Counsel submitted that the application offends Constitutional principles on administration of justice and prayed that the application be dismissed because it’s intended to fetter the respondents from realizing their fruits yet court should protect the respondents’ constitutional right to justice without delay.
In conclusion, Counsel prayed that the court should hold that;
The application does not hold merit in that it does not disclose good cause to necessitate the setting aside of the default judgment.
The application fails because the applicant has no good and plausible defence to the suit.
In the alternative the applicant be ordered to settle all the uncontested amounts and furnish security for due performance of the contested sums and payment of any costs of the suit.
Decision of Court
This application was brought by Notice of Motion under the provisions of Order 36 rule 11, Order 52 rule 1 & 3 of the CPR and Section 98 of the CPA. The facts as earlier stated are that the respondents instituted a summary suit against the applicant and a default judgement was entered against the applicant for UGX 195,890,000/=. The applicant seeks to have the same set aside as well as the orders thereunder and also seeks leave to appear and defend the suit.

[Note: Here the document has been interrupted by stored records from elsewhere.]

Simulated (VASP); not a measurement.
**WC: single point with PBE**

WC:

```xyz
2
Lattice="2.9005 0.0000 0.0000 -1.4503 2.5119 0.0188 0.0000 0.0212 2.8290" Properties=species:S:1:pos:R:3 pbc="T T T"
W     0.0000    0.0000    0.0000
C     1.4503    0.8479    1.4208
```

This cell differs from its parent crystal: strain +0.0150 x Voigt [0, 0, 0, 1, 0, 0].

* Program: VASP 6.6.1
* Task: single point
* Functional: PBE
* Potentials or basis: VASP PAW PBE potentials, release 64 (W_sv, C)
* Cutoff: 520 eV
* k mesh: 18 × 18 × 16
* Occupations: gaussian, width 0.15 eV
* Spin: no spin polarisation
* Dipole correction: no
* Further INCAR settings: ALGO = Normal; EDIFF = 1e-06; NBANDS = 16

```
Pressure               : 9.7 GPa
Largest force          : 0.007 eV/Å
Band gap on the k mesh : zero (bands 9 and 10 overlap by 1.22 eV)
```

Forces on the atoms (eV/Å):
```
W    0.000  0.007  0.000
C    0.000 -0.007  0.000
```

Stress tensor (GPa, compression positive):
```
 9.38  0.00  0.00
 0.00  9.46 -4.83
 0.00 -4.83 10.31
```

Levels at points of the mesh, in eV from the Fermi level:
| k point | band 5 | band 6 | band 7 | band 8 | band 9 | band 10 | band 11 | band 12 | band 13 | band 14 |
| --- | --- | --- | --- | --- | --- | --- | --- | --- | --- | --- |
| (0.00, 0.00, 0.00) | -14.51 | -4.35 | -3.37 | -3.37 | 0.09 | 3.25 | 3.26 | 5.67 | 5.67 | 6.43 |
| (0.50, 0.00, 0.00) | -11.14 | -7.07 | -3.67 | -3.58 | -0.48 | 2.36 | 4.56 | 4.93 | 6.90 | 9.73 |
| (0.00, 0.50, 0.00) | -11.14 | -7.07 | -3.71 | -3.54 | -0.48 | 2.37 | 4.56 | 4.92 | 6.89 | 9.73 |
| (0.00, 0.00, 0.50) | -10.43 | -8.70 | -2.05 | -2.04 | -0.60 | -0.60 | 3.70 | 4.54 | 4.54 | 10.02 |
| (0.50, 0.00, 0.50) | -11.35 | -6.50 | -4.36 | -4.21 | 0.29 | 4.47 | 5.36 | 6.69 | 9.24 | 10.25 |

The grounds of the application are basically that; the judgement was entered during Court vacation without a certificate of urgency, the judgement was entered when the applicant had filed an application for leave to appear and defend, and the judgment was entered on the basis of an affidavit bearing falsehoods relating to the date of service of endorsed plaint on the applicant.
The application as stated earlier was made under Order 36 rule 11 of the CPR which is to the effect that;
“11. Setting aside decree
After the decree the court may, if satisfied that the service of summons was not effective, or for any other good cause, which shall be recorded, set aside the decree, and if necessary stay or set aside execution, and may give leave to the defendant to appear to the summons and to defend the suit, if it seems reasonable to the court so to do, and on such terms as the court thinks fit.”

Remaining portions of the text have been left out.